Drop locks in btrfs_search_slot when reading a tree block.
authorChris Mason <chris.mason@oracle.com>
Wed, 25 Jun 2008 20:01:30 +0000 (16:01 -0400)
committerChris Mason <chris.mason@oracle.com>
Thu, 25 Sep 2008 15:04:03 +0000 (11:04 -0400)
One lock per btree block can make for significant congestion if everyone
has to wait for IO at the high levels of the btree.  This drops
locks held by a path when doing reads during a tree search.

Signed-off-by: Chris Mason <chris.mason@oracle.com>
fs/btrfs/ctree.c
fs/btrfs/ctree.h
fs/btrfs/disk-io.c
fs/btrfs/extent-tree.c

index dff4da0..1b756fa 100644 (file)
@@ -63,7 +63,6 @@ void btrfs_free_path(struct btrfs_path *p)
 void btrfs_release_path(struct btrfs_root *root, struct btrfs_path *p)
 {
        int i;
-       int skip = p->skip_locking;
        int keep = p->keep_locks;
 
        for (i = 0; i < BTRFS_MAX_LEVEL; i++) {
@@ -76,7 +75,6 @@ void btrfs_release_path(struct btrfs_root *root, struct btrfs_path *p)
                free_extent_buffer(p->nodes[i]);
        }
        memset(p, 0, sizeof(*p));
-       p->skip_locking = skip;
        p->keep_locks = keep;
 }
 
@@ -1137,7 +1135,6 @@ static void reada_for_search(struct btrfs_root *root, struct btrfs_path *path,
                return;
 
        node = path->nodes[level];
-       WARN_ON(!path->skip_locking && !btrfs_tree_locked(node));
 
        search = btrfs_node_blockptr(node, slot);
        blocksize = btrfs_level_size(root, level - 1);
@@ -1192,6 +1189,7 @@ static void unlock_up(struct btrfs_path *path, int level, int lowest_unlock)
 {
        int i;
        int skip_level = level;
+       int no_skips = 0;
        struct extent_buffer *t;
 
        for (i = level; i < BTRFS_MAX_LEVEL; i++) {
@@ -1199,27 +1197,24 @@ static void unlock_up(struct btrfs_path *path, int level, int lowest_unlock)

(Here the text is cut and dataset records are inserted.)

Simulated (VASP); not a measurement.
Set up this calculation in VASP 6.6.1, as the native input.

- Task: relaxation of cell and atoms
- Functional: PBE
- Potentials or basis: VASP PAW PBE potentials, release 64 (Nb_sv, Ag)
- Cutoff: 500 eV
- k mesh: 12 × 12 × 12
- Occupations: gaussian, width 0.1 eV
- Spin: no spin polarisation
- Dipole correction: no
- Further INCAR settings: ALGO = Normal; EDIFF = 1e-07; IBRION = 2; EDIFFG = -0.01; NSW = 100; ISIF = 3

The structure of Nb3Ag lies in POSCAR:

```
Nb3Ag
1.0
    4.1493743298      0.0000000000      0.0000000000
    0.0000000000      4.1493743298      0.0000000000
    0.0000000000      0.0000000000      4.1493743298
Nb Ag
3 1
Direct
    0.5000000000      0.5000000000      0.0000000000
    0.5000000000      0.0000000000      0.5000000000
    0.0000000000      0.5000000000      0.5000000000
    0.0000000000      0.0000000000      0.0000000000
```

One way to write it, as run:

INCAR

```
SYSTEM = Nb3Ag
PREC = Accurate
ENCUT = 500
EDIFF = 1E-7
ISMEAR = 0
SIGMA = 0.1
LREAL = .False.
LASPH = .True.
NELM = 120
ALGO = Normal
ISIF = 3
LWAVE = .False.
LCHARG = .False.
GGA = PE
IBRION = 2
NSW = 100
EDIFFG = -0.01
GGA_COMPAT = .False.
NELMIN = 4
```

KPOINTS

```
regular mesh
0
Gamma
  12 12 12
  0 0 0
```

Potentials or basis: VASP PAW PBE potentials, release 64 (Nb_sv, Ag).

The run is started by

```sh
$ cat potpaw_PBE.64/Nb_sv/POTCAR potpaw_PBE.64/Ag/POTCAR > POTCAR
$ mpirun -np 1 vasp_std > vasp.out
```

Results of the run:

                        break;
                if (!path->locks[i])
                        break;
-               if (path->slots[i] == 0) {
+               if (!no_skips && path->slots[i] == 0) {
                        skip_level = i + 1;
                        continue;
                }
-               if (path->keep_locks) {
+               if (!no_skips && path->keep_locks) {
                        u32 nritems;
                        t = path->nodes[i];
                        nritems = btrfs_header_nritems(t);
-                       if (nritems < 2 || path->slots[i] >= nritems - 2) {
-if (path->keep_locks) {
-//printk("path %p skip level now %d\n", path, skip_level);
-}
+                       if (nritems < 1 || path->slots[i] >= nritems - 1) {
                                skip_level = i + 1;
                                continue;
                        }
                }
+               if (skip_level < i && i >= lowest_unlock)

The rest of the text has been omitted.